JOURNALING PROJECT No. 2 – THE DEATH OF THE AUTHOR/Checkpoint 2
"To give a text an Author is to impose
a limit on that text, to furnish it with a final signified, to
close the writing. Such a conception suits criticism very
well, the latter then allotting itself the important task of
discovering the Author... ...beneath the work: when the Author has
been found, the text is 'explained' - victory to the critic." -Barthes Image Music Text pg. 147
I have been pondering the role of authorship in terms of my project expecially due to the collaborative and regionally/historically influenced nature of cooking. Who owns a recipie? and further who gets to decide what becomes the final iteration on it when countless versions with small tweaks exist.
In the information era you can't even invent a new half decent recipie with out it being already created by some food influencer 3 years ago. I find in trying to make fun unexpected uses for fruit as the theme of my course meal, there may be something close to original, but what is to say I am not just frankensteining together 3 different recipies all invented by my predecessors that have subconsciously stuck in my head and can't truly call myself the creator? They say you can't imagine a completely unfamiliar face you have never seen and your brain takes bits and pieces from faces it has remembered and tries its best to make a human face in your imagination. To me, cooking is absolutely the same way, I will never discover a new ingredient unknown to man, and with the ammount of cooking based media I have seen, I almost feel like its a fools errand to try generating something I have never seen before.

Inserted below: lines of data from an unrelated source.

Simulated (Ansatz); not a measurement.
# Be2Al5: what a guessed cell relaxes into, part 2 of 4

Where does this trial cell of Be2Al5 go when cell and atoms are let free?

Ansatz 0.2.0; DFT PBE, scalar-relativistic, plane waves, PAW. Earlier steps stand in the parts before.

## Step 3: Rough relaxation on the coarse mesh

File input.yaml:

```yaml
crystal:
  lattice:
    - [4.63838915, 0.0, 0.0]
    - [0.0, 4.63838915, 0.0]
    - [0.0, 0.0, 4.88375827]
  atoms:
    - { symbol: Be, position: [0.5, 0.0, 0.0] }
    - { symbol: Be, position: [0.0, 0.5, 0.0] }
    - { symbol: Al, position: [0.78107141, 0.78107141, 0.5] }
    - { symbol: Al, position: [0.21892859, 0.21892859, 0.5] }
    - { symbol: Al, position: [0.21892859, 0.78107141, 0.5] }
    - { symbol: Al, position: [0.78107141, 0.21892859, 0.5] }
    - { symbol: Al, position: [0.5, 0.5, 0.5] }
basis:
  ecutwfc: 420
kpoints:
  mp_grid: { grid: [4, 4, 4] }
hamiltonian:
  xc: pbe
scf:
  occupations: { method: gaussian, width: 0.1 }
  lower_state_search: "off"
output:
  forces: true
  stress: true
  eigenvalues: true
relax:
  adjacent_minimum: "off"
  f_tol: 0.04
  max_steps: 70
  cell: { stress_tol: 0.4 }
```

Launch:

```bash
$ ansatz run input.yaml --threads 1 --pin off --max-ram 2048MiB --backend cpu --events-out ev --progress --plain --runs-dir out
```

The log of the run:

Here is a check in on my project progress as of late. I have made rough batches and samples of all 5 of my courses, making tweaks, iterations, and outright substitutions to certain ingredients that started out sounding interesting and ended up tasting alot worse. Two examples close in mind are that of the duck breast which is now chicken breast since I can't afford duck breast, and the goat cheese in the gelee, because well... I don't really like goat cheese and It sounded a lot better in my head than it tasted. Below are two images of courses I think are close enough to being conceptually done being the apple togarashi onigiri and the goat-cheese strawberry tartlet which now has a creamcheese mouse with cranberries and spices instead of goat cheese. Now I need to make one each of the remaining courses in their final, mouth approved forms and I will have something ready to display for the final checkpoint in a few weeks.
I agree with your question of "who owns a recipe?". Like when I say I love my mother's red velvet cake recipe is it her recipe or is it my grandmother, the person she learned it from, recipe or is it the person who made the first red velvet cake? Who do we give credit to?